They don't.
Most regular expression engines do not create an NFA, instead they work by backtracking.
Backtracking is a process of re-visiting every decision you've made, undoing it, and trying another option until something works, which quickly becomes inefficient. Engines are usually not smart enough to eliminate similar paths, and performance of certain patterns can become exponential.
A good explanation can be found in Runaway Regular Expressions: Catastrophic Backtracking.
In the example of ^(a+)+$
with the input aaaaaaaaaaaaX
, the engine will try all combinations:
aaaaaaaaaaaa
aaaaaaaaaaa
a
aaaaaaaaaa
aa
aaaaaaaaaa
a
a
- ...
aa
aaaaaaaaaa
a
aaaaaaaaaaa
- ...
a
a
aaaa
aaaa
aa
... which is a lot.
The OWASP article you've linked to is demonstrating a real denial-of-service attack, but the explanation is purely theoretical - this is not how the attack actually works.
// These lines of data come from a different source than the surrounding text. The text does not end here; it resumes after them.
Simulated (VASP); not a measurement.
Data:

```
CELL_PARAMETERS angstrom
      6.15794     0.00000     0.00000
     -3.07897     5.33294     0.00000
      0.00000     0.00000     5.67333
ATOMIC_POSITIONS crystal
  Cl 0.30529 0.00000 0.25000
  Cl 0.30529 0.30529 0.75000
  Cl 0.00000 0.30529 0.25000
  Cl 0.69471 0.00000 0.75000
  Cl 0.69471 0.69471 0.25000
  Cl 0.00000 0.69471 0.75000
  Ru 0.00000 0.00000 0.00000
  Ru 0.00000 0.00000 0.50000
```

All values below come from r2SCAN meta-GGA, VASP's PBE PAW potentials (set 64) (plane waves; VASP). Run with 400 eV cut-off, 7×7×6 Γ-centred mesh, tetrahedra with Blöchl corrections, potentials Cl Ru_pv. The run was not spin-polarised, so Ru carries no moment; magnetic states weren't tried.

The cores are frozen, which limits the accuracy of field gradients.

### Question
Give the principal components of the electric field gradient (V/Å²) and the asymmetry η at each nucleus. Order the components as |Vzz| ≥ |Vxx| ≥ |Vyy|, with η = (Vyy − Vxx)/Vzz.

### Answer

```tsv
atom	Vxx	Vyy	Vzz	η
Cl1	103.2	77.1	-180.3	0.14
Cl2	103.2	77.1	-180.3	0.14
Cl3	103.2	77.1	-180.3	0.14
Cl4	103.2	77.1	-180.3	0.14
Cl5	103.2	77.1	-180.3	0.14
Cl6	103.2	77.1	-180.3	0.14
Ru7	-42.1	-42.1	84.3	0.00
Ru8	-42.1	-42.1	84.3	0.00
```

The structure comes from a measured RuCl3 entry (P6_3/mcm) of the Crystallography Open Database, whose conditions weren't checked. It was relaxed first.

Matching regular expressions could be implemented better: A canonical article on the subject is Regular Expression Matching Can Be Simple And Fast (but is slow in Java, Perl, PHP, Python, Ruby, ...) which also contains the answer to your question an explains how to build a proper NFA and match patterns efficiently.
One engine that took this approach is RE2, the regular expression library of golang. RE2 does build a NFA, and its performance is much better in general, but there are trade-offs: RE2 does not have common features like lookarounds and back-references.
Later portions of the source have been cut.